1. The research of HRRP automatic recognition based on wideband radar includes four parts:
In the first part, we discuss the sensitivities of airplane targets with the variation of course, pitch and roll angle, the property of the HRRPs near the airplane target’s broadside, and coherent apex phenomena in test data. Furthermore, due to the target-aspect sensitivity, we propose a recursive algorithm for adaptively angular sector segmenting which exploit the nonlinear structure characteristic embedded in HRRP data through classifiers that have probability meaning.

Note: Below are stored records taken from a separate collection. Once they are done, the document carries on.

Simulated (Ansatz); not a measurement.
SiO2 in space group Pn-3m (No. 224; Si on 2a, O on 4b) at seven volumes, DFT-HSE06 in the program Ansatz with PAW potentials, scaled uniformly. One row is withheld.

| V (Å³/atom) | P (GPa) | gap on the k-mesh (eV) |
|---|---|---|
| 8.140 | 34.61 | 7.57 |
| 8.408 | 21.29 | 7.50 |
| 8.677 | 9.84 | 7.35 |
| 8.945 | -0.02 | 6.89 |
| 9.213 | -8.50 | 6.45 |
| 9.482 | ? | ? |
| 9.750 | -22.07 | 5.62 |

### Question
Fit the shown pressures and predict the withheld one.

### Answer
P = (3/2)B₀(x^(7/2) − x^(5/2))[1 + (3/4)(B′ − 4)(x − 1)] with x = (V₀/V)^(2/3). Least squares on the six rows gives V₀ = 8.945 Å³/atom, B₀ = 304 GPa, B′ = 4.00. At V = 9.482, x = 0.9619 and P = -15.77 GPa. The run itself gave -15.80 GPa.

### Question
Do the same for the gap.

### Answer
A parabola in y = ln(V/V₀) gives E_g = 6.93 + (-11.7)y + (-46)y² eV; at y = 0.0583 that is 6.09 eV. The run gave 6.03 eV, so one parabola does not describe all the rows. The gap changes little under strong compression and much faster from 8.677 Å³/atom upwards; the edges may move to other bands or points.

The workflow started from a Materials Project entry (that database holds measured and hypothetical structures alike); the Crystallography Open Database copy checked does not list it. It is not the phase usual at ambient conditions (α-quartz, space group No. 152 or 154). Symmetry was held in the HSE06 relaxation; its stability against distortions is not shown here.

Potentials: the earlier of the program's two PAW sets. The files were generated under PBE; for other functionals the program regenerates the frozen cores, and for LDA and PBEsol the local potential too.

The second part focuses on the sensitivities of amplitude-scale and time-shift in radar HRRP statistical recognition. Most approaches available just use the slide correlation processing or its modifications for time-shift sensitivity while simply normalizing the amplitude-scale. Obviously, approaches available solve the two sensitivity problems disjointedly, which leads to mismatch and limits recognition performance. In order to improve the matching precision, we propose two algorithms to jointly match the amplitude and time-shift, based on independent Gaussian model, PCA subspace and PPCA subspace statistical model. One of the algorithms is used in the training phase and the other one is used in the test phase.
The third part presents a noise-robust adaptive statistical recognition method. We hope to recognize target at long distance in RATR, and therefore, the robustness study of recognition algorithm is necessary. In this part, based on PPCA model and FA model, a robust method for adaptive statistical recognition is presented when test SNR is lower than training SNR.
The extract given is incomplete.